Unstructured data is the fastest growing data around. It's increasing at a compound annual growth rate of 61%, according to IDC, and will account for 80% of worldwide data by 2025. For many large IT organizations, it passed that mark a while ago.
Unstructured data growth is no longer being driven by the usual suspects -- documents, spreadsheets, presentations, photos, videos and audio. The impetus behind its growth today is sources such as logs, IoT devices, social media, CCTV, sensors, metadata and even search engine queries.
Dragon Slayer Consulting's own survey revealed that most unstructured data in the enterprise is cool data (more than 30 days old and infrequently accessed) or cold data (more than 90 days old and rarely accessed). And yet, there it sits on expensive primary storage, constantly consuming budget.

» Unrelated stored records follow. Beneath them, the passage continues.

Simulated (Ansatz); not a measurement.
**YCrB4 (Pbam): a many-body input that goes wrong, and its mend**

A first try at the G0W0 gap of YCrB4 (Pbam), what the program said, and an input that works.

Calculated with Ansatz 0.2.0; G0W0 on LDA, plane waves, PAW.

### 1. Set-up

The challenge with managing unstructured data is how to do it cost-effectively. Unstructured data isn't easily classified or indexed, nor is it easily stored in traditional databases. Additionally, it typically doesn't originate in databases equipped to analyze it, such as JSON, key-value and XML databases. That means the data must be extracted, transformed and loaded into a useful database. It's a labor-intensive, time-consuming and error-prone process that requires scripts or an outside service provider. Moving data around can also create multiple copies of it, meaning more storage, rack space, switch ports, software licenses, power, cooling, cables, transceivers, allocated overhead and administrators. That doesn't make financial sense.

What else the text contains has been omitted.